8. That the GIF and HSF are funds which contain only employer contributions; their values are expressed in units, rather than dollars, which Debtors have accumulated 8,000.94 units at an approximate amount of $100,411.79.
9. The Halliburton Profit Sharing and Savings Plan is a qualified Plan under section 401(a) of the Internal Revenue Code.
CONCLUSIONS OF LAW
A. An ERISA qualified retirement plan such as the one at issue in this case has been determined to be property of the bankruptcy estate so long as it does not qualify as a spendthrift trust. See In re Weeks, 106 B.R. 257 (Bankr.E.D.Okla. 1989); In re Goff, 706 F.2d 574 (5th Cir. 1983).
In the case at issue, if a trust is created at all, it is “self-settled” in the debtor and this, combined with the considerable degree of control which may be exerted over the Plan funds by the Plan Administrator, disqualifies the debtor’s Plan as creating a *264“spendthrift trust.” As a result, the retirement plan is deemed property of the estate.
B. This Court has previously determined that the ERISA provisions “preempt” the Oklahoma exemption statute and thus an ERISA qualified retirement plan such as the one the debtor tries to exempt in this case is not subject to the exemption provisions of Okla.Stat.Ann. tit. 31, § 1(A)(20) (West Supp.1988-89). See Mackey v. Lanier Collections Agency and Service, Inc., 486 U.S. 825, 108 S.Ct. 2182, 100 L.Ed 2d 836 (1988) and In re Weeks, supra, at p. 261-63.

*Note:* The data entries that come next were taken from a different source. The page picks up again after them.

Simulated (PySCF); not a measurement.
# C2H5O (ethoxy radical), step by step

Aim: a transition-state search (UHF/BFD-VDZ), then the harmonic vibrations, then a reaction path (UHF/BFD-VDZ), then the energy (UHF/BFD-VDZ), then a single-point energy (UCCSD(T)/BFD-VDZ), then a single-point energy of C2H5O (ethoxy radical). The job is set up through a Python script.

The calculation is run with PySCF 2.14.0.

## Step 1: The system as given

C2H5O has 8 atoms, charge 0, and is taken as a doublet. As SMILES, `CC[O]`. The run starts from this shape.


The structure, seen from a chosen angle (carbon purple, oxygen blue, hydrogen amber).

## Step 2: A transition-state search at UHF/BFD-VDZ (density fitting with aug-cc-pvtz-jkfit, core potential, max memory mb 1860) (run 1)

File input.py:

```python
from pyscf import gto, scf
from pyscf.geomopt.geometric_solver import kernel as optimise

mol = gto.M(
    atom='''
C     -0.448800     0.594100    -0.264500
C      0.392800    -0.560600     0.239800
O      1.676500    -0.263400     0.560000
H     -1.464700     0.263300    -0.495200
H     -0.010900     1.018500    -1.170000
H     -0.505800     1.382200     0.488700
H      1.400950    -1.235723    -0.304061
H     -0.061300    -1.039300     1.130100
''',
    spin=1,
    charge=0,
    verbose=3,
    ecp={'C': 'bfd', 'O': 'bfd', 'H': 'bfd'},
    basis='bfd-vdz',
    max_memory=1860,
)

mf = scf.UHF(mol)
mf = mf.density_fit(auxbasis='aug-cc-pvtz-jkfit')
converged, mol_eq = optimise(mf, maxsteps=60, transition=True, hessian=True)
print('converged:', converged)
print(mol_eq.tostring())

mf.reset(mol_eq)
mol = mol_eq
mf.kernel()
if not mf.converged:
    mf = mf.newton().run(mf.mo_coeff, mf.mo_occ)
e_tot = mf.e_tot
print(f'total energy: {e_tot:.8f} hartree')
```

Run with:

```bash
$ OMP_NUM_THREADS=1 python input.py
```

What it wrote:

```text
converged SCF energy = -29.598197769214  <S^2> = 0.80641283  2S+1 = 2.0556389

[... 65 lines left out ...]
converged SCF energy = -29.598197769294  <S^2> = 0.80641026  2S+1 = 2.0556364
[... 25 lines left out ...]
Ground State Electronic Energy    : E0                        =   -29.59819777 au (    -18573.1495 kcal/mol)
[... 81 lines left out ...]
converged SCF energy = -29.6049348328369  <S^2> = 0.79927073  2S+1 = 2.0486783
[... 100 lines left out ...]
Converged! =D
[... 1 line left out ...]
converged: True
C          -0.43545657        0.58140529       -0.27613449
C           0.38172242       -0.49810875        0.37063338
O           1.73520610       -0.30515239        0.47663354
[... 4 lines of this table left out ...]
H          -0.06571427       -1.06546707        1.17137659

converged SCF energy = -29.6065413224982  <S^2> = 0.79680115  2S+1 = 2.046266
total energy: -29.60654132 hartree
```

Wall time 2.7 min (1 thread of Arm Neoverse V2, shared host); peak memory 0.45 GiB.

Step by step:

C. The debtors also raise an issue which this Court has not addressed in its previous rulings on the exemptability of ERISA qualified retirement plans. Namely, the debtor asserts that 11 U.S.C. § 522(b)(2)(A) permits the debtors to exempt the retirement plan at issue. This section provides that “any property that is exempt under federal law, other than subsection (d) of this section ...” may be claimed as exempt by a debtor. Since the ERISA statutes require that a qualified plan contain “nonassignability and nonal-ienation” clauses which prohibit the' garnishment of ERISA qualified plans, and since the ERISA law is a federal law, the debtors argue that the Plan at issue should be exempt under § 522(b)(2)(A) of the Bankruptcy Code.
Although the debtors cite two relatively recent opinions that have accepted this argument [In re Komet, 104 B.R. 799 (Bankr. W.D.Texas 1989) and In re Burns, 108 B.R. 308 (Bankr.W.D.Okla.1989) ], the vast majority of Courts, including the Circuit Courts which have addressed this issue, have declined to follow this view and have determined that Congress did not intend for ERISA to be included as a “federal law” envisioned by § 522(b)(2)(A). See In re Graham, 726 F.2d 1268 (8th Cir.1984); In re Goff, 706 F.2d 574 (5th Cir.1983); In re Lichstrahl, 750 F.2d 1488 (11th Cir.1985) and In re Brown, 95 B.R. 216 (Bankr.N.D. Okla.1989).
We concur with the reasoning of these decisions. The House and Senate Reports which address this provision include a nonexclusive list of laws intended to be addressed by this section. See S.Rep. No. 989, 95th Cong., 2nd Sess. 75, reprinted in 1978 U.S.Code Cong. & Ad.News 5787, 5861, 6315; H.R.Rep. No. 595, 95th Cong., 2nd Sess. 360 (1977). We find great merit in the “conceptual distinction” between the statutes listed in the legislative history and the ERISA statutes, in that the specific statutes listed are uniquely created federal protections in areas governed by the federal government, where ERISA is an attempt to regulate private employers and to protect employee retirement benefits. As a result, we reject the debtors’ urging to follow In re Komet, supra, and instead find that ERISA is not the “federal law” addressed under § 522(b)(2)(A).
Further, we must give some credence to the fact that ERISA became law in 1974, well in advance of the passage in 1978 of the Bankruptcy Code. Thus, while Congress was aware of ERISA, it did not include this statute in those federal laws intended to be affected by § 522(b)(2)(A).
IT IS THEREFORE ORDERED that the Halliburton Profit Sharing and Savings Plan is property of this estate. Further, the Objection to Exemption filed by the Trustee is hereby sustained for the reasons set forth hereinabove.